Rep. David Rouzer (R-NC7) co-sponsored the bill that will authorize the U.S. Army Corps of Engineers (USACE) to take measures to address issues with water supply and waste water infrastructure, flood control, navigation, and ecosystem restoration, such as shoreline restoration.

“Today’s passage of the Water Resources Development Act (WRDA) of 2022 is a critical win for the U.S. economy and our communities throughout North Carolina,” said Rouzer in a news release. “This WRDA bill brings focus and priority to important projects in our state and throughout the country that will help to better protect families from flooding and includes initiatives to improve the strength and durability of our ports and inland waterways.

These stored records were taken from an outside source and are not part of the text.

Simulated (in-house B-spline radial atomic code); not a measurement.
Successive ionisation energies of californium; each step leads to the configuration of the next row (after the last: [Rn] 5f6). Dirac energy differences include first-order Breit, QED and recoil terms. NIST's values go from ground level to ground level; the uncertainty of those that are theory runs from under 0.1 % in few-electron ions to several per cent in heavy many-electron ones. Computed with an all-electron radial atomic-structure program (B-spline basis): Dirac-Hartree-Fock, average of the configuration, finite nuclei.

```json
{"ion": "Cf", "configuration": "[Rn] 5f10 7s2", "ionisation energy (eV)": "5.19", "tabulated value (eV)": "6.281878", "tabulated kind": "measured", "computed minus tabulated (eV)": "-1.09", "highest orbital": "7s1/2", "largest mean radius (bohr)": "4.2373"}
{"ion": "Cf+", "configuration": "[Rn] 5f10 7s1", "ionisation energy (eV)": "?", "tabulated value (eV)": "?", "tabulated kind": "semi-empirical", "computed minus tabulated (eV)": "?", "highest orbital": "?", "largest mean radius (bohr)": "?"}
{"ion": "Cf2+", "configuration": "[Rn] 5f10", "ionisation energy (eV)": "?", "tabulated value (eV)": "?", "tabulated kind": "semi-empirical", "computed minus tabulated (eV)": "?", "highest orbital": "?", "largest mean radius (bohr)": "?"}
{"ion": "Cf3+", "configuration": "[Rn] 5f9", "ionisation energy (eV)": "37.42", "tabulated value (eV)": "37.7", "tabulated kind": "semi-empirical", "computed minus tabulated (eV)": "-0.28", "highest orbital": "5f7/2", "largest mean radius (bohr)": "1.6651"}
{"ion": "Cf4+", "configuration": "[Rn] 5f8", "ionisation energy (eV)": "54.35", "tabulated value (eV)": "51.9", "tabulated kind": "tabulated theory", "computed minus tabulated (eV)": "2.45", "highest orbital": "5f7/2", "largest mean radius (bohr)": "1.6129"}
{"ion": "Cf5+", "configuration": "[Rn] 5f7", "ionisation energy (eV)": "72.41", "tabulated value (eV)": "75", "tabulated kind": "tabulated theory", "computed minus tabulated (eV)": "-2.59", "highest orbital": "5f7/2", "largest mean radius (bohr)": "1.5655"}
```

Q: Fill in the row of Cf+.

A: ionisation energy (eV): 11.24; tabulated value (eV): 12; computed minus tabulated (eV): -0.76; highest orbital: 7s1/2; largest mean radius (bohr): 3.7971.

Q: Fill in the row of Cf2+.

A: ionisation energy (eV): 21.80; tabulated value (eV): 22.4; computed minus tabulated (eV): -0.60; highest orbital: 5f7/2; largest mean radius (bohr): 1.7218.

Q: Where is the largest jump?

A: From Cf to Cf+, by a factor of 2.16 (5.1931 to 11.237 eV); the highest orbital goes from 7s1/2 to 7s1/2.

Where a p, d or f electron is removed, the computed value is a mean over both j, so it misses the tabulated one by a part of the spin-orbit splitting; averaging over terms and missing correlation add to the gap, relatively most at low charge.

North Carolina projects that are mentioned in the bill include:

  • Authorization of North Carolina National Coastal Mapping Study to map inland and coastal waterways to identify potential hazards that may increase flood risk. Once mapped, the authorization includes a feasibility study for dredging inland waterways.
  • Shoreline and Riverine Restoration to permit the USACE to undergo projects that will help protect riverbanks from erosion and protect coastal shorelines. This authorization identifies Southport as a priority for repairs caused by erosion.
  • Coastal Storm Risk Management Projects that will increase funding for beach renourishment projects where costs are higher because of a legal requirement to use sediment other than the lowest cost option. These coastal management projects include Wrightsville Beach and Carolina Beach.

“This bill also includes federal support of beach renourishment projects in the district by funding the additional costs incurred on these projects caused by the re-interpretation of the Coastal Barrier Resource Act by the Biden Administration’s Department of Interior,” added Rouzer.